Before the crisis, the Republicans had taken over many new seats in Congress following the 1994 election, vowing to reduce the budget and making Clinton seem weak. But when Gingrich and others forced the federal government shutdown, the public outrage actually made Clinton politically stronger. His administration later claimed the shutdown cost U.S. taxpayers as much as $800 million.
Rep. Gary Ackerman (D-Roslyn Heights) recalled that his office received "many calls" from angry constituents, upset about the loss of services. "People realized who shut down the government," he said, warning that New York officials should think carefully before allowing a state-government shutdown.
"It was a big victory for Clinton," said Paul Light, a professor of public service at New York University. "It showed that shutting down the government is not the best way to handle things. Americans hate bureaucracy, but they want their government to get things done."
A brief 1990 federal shutdown, which resulted from a dispute between then-Republican President George H.W. Bush and congressional Democrats also carried unexpected impact, Light noted. The budget battle eventually prompted Bush to agree to a tax increase that came back to haunt him in the 1992 election, which he lost to Clinton.

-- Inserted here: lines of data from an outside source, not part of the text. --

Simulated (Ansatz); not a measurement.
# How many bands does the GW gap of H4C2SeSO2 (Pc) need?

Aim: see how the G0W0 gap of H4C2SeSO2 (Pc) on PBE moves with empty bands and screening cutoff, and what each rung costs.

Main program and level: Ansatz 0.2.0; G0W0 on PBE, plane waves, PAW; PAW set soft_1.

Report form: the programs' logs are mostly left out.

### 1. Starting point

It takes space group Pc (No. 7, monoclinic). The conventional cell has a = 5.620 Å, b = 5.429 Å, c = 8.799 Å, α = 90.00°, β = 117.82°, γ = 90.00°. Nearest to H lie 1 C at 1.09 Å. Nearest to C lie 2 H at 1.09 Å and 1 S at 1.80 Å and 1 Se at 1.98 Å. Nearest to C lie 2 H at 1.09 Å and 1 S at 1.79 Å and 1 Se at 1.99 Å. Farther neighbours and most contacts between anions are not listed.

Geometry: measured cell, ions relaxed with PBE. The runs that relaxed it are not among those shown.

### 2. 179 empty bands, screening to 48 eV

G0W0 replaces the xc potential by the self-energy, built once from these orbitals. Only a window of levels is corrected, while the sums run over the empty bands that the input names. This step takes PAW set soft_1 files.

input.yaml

If New York State government were to close due to the fight in Albany over reducing a $9.2-billion state budget gap, the consequences might be more hurtful than anticipated for politicians, including Gov. David A. Paterson and members of the State Legislature, Light warned.
"It's all in the details of what you cut," Light said. Paterson "is putting things on the chopping block, like furloughing teachers, but parents want teachers in their kids' classroom."